Grayback Mountain (near Applegate, Ore.)

Rating (Out of 5): 4.5

Location: Near Applegate, Ore.

Distance: From lower trailhead, 3.6 miles round-trip to Grayback Meadows, 5.8 to summit. From upper trailhead, 2.6 miles to Grayback Meadows, 4.8 to summit.

Difficulty: moderate/hard

Camping: Yes

Quick hit: This glorious trail weaves through an old-growth forest before stopping at Grayback Meadows, which during the early spring is packed with a bright array of wildflowers and views of the Applegate Valley. The lower trailhead adds a mile to the hike, but follows a nice little stream and so, if you’re up to it, it worth the extra effort. In the Grayback Meadows area there is a snow survey cabin that’s worth checking out, along with the charred remains of the Krause Cabin, which burned down in 2002.

Reaching the summit requires a little more work, a map and compass, or a hand held GPS device.

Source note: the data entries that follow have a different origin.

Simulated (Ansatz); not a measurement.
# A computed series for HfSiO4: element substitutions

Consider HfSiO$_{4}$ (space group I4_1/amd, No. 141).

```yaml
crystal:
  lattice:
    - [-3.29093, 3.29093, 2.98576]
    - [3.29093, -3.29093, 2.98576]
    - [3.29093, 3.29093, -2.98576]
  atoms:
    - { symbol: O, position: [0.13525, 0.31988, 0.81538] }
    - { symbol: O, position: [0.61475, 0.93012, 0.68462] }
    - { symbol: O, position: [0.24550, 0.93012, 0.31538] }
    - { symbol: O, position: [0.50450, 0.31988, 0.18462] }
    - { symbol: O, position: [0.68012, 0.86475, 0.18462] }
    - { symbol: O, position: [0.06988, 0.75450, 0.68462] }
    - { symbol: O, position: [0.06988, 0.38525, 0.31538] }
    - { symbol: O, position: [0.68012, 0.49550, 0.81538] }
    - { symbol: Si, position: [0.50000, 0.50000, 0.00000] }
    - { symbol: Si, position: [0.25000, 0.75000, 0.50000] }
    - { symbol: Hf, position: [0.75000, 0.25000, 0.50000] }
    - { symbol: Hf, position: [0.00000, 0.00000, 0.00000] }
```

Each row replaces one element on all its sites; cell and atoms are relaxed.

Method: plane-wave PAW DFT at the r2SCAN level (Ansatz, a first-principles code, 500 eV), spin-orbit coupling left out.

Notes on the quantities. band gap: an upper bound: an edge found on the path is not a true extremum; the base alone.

There are a few different options, but the route I've taken runs from the Upper O'Brian Creek Trailhead for 0.9 miles to a trail junction. At the junction, go right and in 1.2 miles reach the Boundary Trail junction. From here, go left 133 feet and head off-trail to the right, climbing southwest through a grassy meadow toward a silver-gray peak 342 feet above. From the silver-gray peak, follow a faint trail through a wooded area and bushwhack and climb the final 559 feet and 0.8 miles to the summit.

The off-trail section climbs 901 feet in one mile and is not easy (the colony of black flies that call the summit home are particularly annoying). But from the summit, the view extends to the Pacific Ocean and includes the Red Buttes, Siskiyou Wilderness and Mount Shasta, to name just a few.

Directions: Follow Highway 238 south of Grants Pass for 11.5 miles to the green bridge over the Applegate, just before the town of Applegate. At the bridge turn south on Thompson Creek Road for 11.9 miles. Where pavement ends at a pass, turn sharply to the right past an “O’Brien Creek Trail” sign onto Road 1005. Follow this gravel road 2.3 miles to the lower O’Brien Creek trailhead on the left. Stop here for access to the lower trailhead. Continue another 1.7 miles uphill to the upper trailhead. From the upper trailhead, the trail begins along an old roadbed.